Living in an Usurped Domain

Kolkata, the abode of intellectuals and artists found one of the strongest protest meetings on 14th May. Oindrilla Maity captures the spirit of the Kolkatan Artists’ protest against the Baroda incident.  

Cultural activists of West Bengal are appalled and outraged. Despite an afternoon torrential downpour, the art-world in West Bengal launched a protest meeting against moral policing on art at the MS University, Baroda, which disrupted the ongoing examination and evaluation of students’ works. At 4 pm in the evening, artists, critics, art historians and students gathered at the Academy of Fine Arts on 14th May, voicing against the assault on a secular stream such as art is.

The protesters carried in their hands placards that read captions such as: ‘Stop assaults on Art’; ‘Art is secular, refrain from saffronising Art’, and many more. The protest in the city is held simultaneously with meetings of the same kind in Delhi, Mumbai, and Baroda as well as in Shantiniketan in West Bengal, where the artist teachers and students from Kala Bhavana – the Visual Arts Faculty – took part in the protest meet. In Kolkata, eminent artists Jogen Chowdhury, Suvaprasanna Bhattacharya, Samir Aich, Abhijit Gupta, Chhatrapati Dutta and members of Khoj Kolkata took the lead.
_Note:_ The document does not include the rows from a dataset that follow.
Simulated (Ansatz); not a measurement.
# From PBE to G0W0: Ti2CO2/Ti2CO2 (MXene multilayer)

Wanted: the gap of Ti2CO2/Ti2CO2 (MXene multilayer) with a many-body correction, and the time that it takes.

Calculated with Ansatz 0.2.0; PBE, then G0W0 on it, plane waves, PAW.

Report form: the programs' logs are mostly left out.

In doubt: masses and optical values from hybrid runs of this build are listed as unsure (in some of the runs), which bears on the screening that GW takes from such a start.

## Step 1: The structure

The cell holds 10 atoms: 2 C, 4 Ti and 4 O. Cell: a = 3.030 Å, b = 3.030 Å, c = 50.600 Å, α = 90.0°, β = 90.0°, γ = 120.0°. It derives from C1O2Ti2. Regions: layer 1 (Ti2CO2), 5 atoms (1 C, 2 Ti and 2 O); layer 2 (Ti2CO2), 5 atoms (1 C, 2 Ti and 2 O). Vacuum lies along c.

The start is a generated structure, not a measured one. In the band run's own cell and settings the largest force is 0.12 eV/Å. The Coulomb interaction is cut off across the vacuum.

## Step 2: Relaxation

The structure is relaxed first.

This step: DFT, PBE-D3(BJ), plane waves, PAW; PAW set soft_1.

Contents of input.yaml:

Art Historian Tapati Guha Thakurta , who addressed the meetng here today, spoke on the necessity of providing art education to the lay public and added that ‘…the nude is an integral part of our culture.’ In this context she mentioned Hussain’s renditions of the Hindu icons in their nude forms. True, vandalisms of such kind in the form of assaults on art are a new national morality that has dawned in India of late. Art critic and scholar Pranab Ranjan Ray while speaking in the meeting said that it was ‘against public morality.’

Art critic Kishore Chatterjee stated that ‘the practice of art iss private’ and hence, an assault on it by politically appointed brigands who are claimers of religious purity is terrible and we should vehemently be protesting it. A petition addressed to the Prime Minister of India, the Chief Justice of the Supreme Court, the Chief Minister of West Bengal and the Ministry of Culture singed by all those who were present at the meeting will be sent tomorrow.

The opening paragraph of the petition reads: ‘We, the cultural activists of West Bengal are shocked and feel horrified at yet another round of brutal suppression of constitutionally guaranteed right to (self-) expression and democratic practice of autonomy and of academic institutions by religious bigots trying to dictate the terms of public morality with unabashed state support.’ Such vandalism ‘in the name of religious sanctity’ reminds one of the ‘Taliban mould’. Interventions of such kind curtail our freedom of thought and free expressions. The petition therefore appeals to punishing the vandals and withdrawal of a forged case against the ‘offending’ student and his release and the withdrawal of the suppression order against the Dean, Prof. Shivaji Panikkar and ask the V.C. to apologize for acting as ‘a slave of the forces of darkness’. Two letters to the Editor of The Telegraph (May 15) written by Prof. Gulammohammed Sheikh from Baroda , and a second one written by Partha Chatterjee , Sukanto Chaudhuri and 47 others from the Centre for Studies  in Social Sciences , Calcutta, Jadavpur University and the IIM, state such heckling of students and teachers as amounting to ‘a gross violation of the academic life and autonomy of a university and is to be strongly condemned’.